HIGH school students in Berlin are concerned about what the rest of the world thinks of Germany after an anti-racism demonstration was disrupted here Nov. 9.
The following day, students at Fritz-Karsen Schule here were outraged. "I was really ashamed to be German," says Marjola Wende, an 18-year-old student. "First there were right-wing people who threw stones at refugees, and now left-wing people attack politicians. People all over the world think that there are no sensible people in Germany."
As 350,000 people gathered in Berlin to show their support for tolerance toward foreign refugees, ultra-leftists hurled eggs, tomatoes, and paint bombs at politicians speaking to the crowd.

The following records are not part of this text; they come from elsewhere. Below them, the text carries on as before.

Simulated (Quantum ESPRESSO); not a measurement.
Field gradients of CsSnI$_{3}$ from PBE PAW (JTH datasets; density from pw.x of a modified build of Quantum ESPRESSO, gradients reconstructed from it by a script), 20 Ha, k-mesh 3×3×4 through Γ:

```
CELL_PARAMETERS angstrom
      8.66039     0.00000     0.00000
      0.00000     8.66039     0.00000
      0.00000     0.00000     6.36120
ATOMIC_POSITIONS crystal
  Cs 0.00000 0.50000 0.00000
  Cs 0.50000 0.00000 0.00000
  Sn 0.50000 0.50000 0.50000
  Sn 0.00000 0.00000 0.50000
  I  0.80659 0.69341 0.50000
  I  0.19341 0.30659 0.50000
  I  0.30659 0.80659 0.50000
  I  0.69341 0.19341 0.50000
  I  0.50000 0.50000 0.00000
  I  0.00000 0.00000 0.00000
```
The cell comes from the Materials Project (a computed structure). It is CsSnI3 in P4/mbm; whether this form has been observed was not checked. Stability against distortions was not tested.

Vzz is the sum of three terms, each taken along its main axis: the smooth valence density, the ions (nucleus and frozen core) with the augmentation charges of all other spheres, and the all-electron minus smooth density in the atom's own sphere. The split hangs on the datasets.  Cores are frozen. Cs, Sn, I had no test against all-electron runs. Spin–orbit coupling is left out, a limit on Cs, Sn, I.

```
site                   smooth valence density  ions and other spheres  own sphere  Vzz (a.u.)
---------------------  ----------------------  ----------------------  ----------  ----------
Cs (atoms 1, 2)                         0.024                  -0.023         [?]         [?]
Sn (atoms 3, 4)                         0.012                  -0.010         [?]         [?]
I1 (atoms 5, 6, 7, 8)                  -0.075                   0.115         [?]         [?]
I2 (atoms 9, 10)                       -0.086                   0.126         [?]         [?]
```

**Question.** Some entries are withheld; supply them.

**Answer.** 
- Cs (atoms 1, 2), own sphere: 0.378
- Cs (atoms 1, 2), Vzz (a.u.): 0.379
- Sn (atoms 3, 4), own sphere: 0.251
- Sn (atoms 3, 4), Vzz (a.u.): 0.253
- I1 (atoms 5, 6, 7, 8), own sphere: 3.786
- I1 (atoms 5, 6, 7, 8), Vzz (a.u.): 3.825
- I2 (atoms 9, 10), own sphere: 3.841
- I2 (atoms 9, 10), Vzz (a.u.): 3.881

Students here in Berlin are worried that observers from other countries will focus only on the left-wing radicals.
"The United States newspapers see only these 300 extremists," complains a student. "They don't see the 350,000 who want peace."
Several students criticized the German politicians at the rally for failing to deal with the extremists. After the onslaught began, President Richard von Weizsacker stopped speaking and hid along with other politicians behind a wall of police riot shields.
"Mr. Weizsacker should have changed his speech when he saw the extremists," says 17-year-old Silke Michaeli. "He has to talk to them and involve these people more.... I thought he was the person who could really change something."
Ms. Michaeli blames the pressures of reunifying East and West Germany for the growing frustration. "I really think that most people don't want to be so aggressive," she says. "But because of their situation - they've lost their jobs or can't get them - they are afraid."
Student Dennis Tefs agrees: "I'm a bit frightened that the people in East Germany can't deal with their problems, and more and more people will get involved with these extremists."